Postby Mr Purple » Wed Oct 18, 2023 1:08 pm

P!N20 wrote:
Wed Oct 18, 2023 12:38 pm
“Our car parks aren’t structurally safe for our heavier cars,” Mepham said.

Any structural engineers in the house? Sounds like **** to me.
No, this does not surprise me in the slightest. Consider when the car parks were made the average vehicle weight would have been well over 1500kg, and a lot of them especially the EVs are well over 2000kg now. The margins were unlikely to be that high.

Also bizarrely people are often so overweight themselves these days that it's not that difficult to exceed the GVM of some cars with a bunch of heavy passengers and some luggage.

I think it's all linked. More people (over 60% of the population) are overweight. So they buy bigger cars because they're easier to get in and out of (plus accommodate for their various injuries caused by being overweight). Personally the fact I didn't fit in my car would cause me to think 'I should lose weight' rather than just buy a bigger car but we're clearly in the minority now.

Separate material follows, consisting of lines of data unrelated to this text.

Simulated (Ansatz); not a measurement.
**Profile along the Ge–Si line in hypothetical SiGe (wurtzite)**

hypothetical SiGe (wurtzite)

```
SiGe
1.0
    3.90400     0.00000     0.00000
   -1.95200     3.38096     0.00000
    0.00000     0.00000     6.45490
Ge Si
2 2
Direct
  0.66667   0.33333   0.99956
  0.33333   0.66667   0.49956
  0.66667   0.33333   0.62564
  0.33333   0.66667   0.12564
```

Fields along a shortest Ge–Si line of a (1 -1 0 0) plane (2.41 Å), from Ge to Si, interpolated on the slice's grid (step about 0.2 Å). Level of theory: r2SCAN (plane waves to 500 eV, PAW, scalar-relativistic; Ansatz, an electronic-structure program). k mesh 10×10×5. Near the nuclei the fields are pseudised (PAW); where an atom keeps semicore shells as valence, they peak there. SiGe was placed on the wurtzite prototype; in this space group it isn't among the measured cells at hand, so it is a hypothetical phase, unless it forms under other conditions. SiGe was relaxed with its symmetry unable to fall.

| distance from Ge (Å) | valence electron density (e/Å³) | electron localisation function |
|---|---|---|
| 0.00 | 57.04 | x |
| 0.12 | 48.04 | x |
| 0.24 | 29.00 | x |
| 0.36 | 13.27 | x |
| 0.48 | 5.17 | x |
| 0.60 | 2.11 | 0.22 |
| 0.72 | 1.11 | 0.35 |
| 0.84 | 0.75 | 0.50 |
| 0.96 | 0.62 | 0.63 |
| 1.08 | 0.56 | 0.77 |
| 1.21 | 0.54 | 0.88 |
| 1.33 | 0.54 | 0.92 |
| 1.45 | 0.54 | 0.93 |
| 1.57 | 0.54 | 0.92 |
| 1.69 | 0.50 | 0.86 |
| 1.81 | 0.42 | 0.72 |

Weird progression. People are bigger so buy bigger cars, which now need bigger parking spaces. What annoys me most about this is that a lot of these massive cars get tax breaks. We should be absolutely taxing the oblivion out of them. It'd be easy to do - even keeping it fair with exemptions for big families and rural buyers. Of course everyone thinks they need a massive SUV 'because of country driving' despite having an inner city postcode.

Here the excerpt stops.